Monte Carlo Sampling Methods: Inverse Transform, Rejection, and Composition

Monte Carlo methods rely on random sampling to approximate distributions and integrals. In this post, we’ll explore three major sampling techniques for generating random variables from arbitrary distributions:

Inverse Transform Sampling
Acceptance-Rejection Sampling
Composition Method

We’ll derive these methods mathematically and then show working Python code examples using sympy, numpy, and seaborn for visualization.

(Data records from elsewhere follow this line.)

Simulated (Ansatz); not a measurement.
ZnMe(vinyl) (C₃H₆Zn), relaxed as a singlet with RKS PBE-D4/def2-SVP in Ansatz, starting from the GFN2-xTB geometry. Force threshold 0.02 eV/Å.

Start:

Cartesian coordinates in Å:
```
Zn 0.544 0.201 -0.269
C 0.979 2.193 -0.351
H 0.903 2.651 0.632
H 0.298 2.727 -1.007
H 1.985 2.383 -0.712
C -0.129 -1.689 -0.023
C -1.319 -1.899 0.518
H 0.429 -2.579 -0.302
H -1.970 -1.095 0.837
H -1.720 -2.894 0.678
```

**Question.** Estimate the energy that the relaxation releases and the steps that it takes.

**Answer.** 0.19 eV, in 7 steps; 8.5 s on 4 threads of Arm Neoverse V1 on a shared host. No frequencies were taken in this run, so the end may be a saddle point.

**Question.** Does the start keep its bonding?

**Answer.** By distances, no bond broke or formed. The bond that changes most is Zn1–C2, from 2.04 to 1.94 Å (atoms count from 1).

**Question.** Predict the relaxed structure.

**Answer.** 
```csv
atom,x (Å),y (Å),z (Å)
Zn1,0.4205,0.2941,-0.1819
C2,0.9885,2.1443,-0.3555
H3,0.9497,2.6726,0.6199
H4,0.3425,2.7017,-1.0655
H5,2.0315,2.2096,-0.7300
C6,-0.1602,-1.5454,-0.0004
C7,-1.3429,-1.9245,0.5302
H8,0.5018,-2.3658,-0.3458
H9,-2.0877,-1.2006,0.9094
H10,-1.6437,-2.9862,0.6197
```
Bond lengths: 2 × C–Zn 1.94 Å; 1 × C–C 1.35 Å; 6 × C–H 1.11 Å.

1. Inverse Transform Sampling

Given a Cumulative Distribution Function (CDF) \(F(x)\), we can generate samples by inverting it.

Mathematical Foundation

If \(U \sim \text{Uniform}(0,1)\), then:

\[X = F^{-1}(U)\]

produces samples \(X\) from the target distribution.

To demonstrate, define:

\[F(x) = \frac{1}{4}(x + 3x^2)\]

The corresponding Probability Density Function (PDF) is:

\[f(x) = F'(x) = \frac{1}{4}(1 + 6x)\]

We verify that it integrates to 1:

\[\int_0^1 f(x)\,dx = \frac{1}{4} \int_0^1 (1 + 6x)\,dx = \frac{1}{4}(1 + 3) = 1\]

Code Implementation

import sympy as sp
from sympy import integrate, Symbol, diff, Eq, solve
import numpy as np
import seaborn as sns

x, u = sp.symbols('x u', real=True, positive=True)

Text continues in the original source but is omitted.